Kinglet in Mythology & Folklore
Kinglets and members of the kinglet family feature in a number of stories and legends dating back to Aristotle. Most stories only mention these birds in passing or conflate them with other birds. In each story, though, the unusual and charming character of the kinglet shines through.
One particular myth which the kinglet seems unable to shake in Europe is that of the “Woodcock Pilot.” According to old European superstitions, the Goldcrest, a kinglet with a bright golden stripe on its head, was far too small to navigate the North Sea each year during migration season. So, each year when this tiny feathered visitor would arrive from Scandinavia during the Autumn migration season, people would speculate as to how such a small bird could handle such a daunting journey. It so happens that the arrival of the Goldcrest often coincides with the arrivals of other migrants, including the woodcock. It became a common bit of folk wisdom that the waifish Goldcrest conquered the North Sea by hitching a ride upon traveling woodcocks each year. Because of this decidedly untrue story, Goldcrests and other members of the kinglet family have long been referred to as “Woodcock Pilots.” (6)
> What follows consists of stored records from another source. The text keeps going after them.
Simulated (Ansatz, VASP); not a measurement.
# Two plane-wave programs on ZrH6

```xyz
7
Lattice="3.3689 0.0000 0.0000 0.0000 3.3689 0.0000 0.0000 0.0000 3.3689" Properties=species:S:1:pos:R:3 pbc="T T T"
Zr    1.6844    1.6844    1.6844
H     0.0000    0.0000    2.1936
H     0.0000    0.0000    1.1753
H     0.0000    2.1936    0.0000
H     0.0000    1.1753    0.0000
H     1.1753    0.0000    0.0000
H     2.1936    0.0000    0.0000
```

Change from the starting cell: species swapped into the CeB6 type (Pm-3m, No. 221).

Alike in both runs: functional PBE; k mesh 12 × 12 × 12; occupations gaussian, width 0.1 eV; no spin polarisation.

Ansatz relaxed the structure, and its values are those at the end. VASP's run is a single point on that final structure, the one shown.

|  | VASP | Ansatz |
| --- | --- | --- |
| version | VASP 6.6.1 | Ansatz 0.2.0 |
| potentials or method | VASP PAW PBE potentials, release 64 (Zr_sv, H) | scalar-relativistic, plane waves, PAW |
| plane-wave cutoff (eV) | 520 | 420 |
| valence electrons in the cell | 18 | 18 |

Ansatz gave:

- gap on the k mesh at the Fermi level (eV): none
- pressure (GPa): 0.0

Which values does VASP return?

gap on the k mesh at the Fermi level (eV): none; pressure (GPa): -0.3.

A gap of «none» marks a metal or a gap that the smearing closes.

Stories like this one highlight the tiny-yet-mighty personality of the kinglet. In many stories, the kinglet’s small size is a hurdle which the enterprising bird must overcome with wit and ingenuity. This energetic sharpness is not confined to myth, as anyone who has watched a kinglet at length can tell you. Although real kinglets don’t seem to mind being small, these birds certainly embody this tiny trickster persona.
Native American Mythology:
Kinglets don’t feature heavily in Native American mythology, however they are associated with fire and the sun. In limited cases, kinglets are considered to be harbingers of storms or spirits which represent the wind, sky, or weather.
There are a few legends which claim that the species of kinglet present in North Africa, the Common Firecrest, would occasionally be spotted cleaning the teeth of Nile crocodiles. (7) This is almost certainly not true, as modern renditions of this story firmly indicate that the bird which cleans crocodiles’ teeth is the Egyptian Plover. Furthermore, it is hotly contested whether the Egyptian Plover engages in this behavior at all. (8)
It is no surprise, though, that kinglets which are known for their frenetic energy would be attached to such a legend. If any bird is intrepid enough to be a crocodile’s dentist, the kinglet certainly fits the bill.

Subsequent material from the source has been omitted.